UNITED
STATES
SECURITIES AND EXCHANGE COMMISSION
WASHINGTON, DC 20549
FORM 8-K
CURRENT REPORT
Pursuant to Section 13 or 15(d) of the Securities Exchange Act of 1934
Date of Report (Date of earliest event reported): April 10, 2020
RTW RETAILWINDS,
INC.
(Exact name of registrant as specified in its charter)
DELAWARE (State or other jurisdiction of incorporation) |
1-32315 (Commission File Number) |
33-1031445 (IRS Employer Identification No.) |
330 West 34th Street
9th Floor
New York, New York 10001
(Address of principal executive offices, including Zip Code)
(212) 884-2000
(Registrant’s telephone number, including area code)
Not Applicable
(Former name or former address, if changed since last report)
Check the appropriate box below if the Form 8-K filing is intended to simultaneously satisfy the filing obligation of the registrant under any of the following provisions:
¨ Written communications pursuant to Rule 425 under the Securities Act (17 CFR 230.425)

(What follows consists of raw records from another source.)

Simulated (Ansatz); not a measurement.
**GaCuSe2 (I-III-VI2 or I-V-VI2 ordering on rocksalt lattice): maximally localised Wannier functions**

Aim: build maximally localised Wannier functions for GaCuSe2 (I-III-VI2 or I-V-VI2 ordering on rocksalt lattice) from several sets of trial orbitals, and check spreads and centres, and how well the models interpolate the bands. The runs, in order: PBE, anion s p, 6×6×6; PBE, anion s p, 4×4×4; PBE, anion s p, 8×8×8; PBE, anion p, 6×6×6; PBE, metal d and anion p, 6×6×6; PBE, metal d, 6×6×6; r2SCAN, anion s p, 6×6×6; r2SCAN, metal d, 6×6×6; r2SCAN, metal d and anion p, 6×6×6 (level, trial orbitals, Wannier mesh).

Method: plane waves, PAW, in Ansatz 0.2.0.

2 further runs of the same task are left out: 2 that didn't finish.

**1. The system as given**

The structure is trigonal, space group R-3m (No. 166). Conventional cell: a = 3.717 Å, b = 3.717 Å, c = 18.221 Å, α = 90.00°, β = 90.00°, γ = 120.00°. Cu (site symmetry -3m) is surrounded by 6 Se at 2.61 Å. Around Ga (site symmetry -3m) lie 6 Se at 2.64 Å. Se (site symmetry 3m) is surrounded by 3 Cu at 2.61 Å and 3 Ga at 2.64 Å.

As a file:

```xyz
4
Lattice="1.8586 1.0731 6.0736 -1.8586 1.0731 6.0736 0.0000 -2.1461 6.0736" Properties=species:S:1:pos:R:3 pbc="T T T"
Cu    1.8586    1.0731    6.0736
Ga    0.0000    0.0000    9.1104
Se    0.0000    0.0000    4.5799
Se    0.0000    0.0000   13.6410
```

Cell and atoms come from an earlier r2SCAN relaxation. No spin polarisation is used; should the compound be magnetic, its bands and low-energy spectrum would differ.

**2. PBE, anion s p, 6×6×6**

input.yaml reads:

¨ Soliciting material pursuant to Rule 14a-12 under the Exchange Act (17 CFR 240.14a-12)
¨ Pre-commencement communications pursuant to Rule 14d-2(b) under the Exchange Act (17 CFR 240.14d-2(b))
¨ Pre-commencement communications pursuant to Rule 13e-4(c) under the Exchange Act (17 CFR 240.13e-4(c))
Securities registered pursuant to Section 12(b) of the Act:
Title of each class | Trading Symbol(s) | Name of each exchange on which registered | ||
Common Stock, par value $0.001 per share | RTW | New York Stock Exchange |
Indicate by check mark whether the registrant is an emerging growth company as defined in Rule 405 of the Securities Act of 1933 (§230.405 of this chapter) or Rule 12b-2 of the Securities Exchange Act of 1934 (§240.12b-2 of this chapter).
Emerging growth company ¨
If an emerging growth company, indicate by check mark if the registrant has elected not to use the extended transition period for complying with any new or revised financial accounting standards provided pursuant to Section 13(a) of the Exchange Act. ¨
Item 5.02 Departure of Directors or Certain Officers; Election of Directors; Appointment of Certain Officers; Compensatory Arrangements of Certain Officers.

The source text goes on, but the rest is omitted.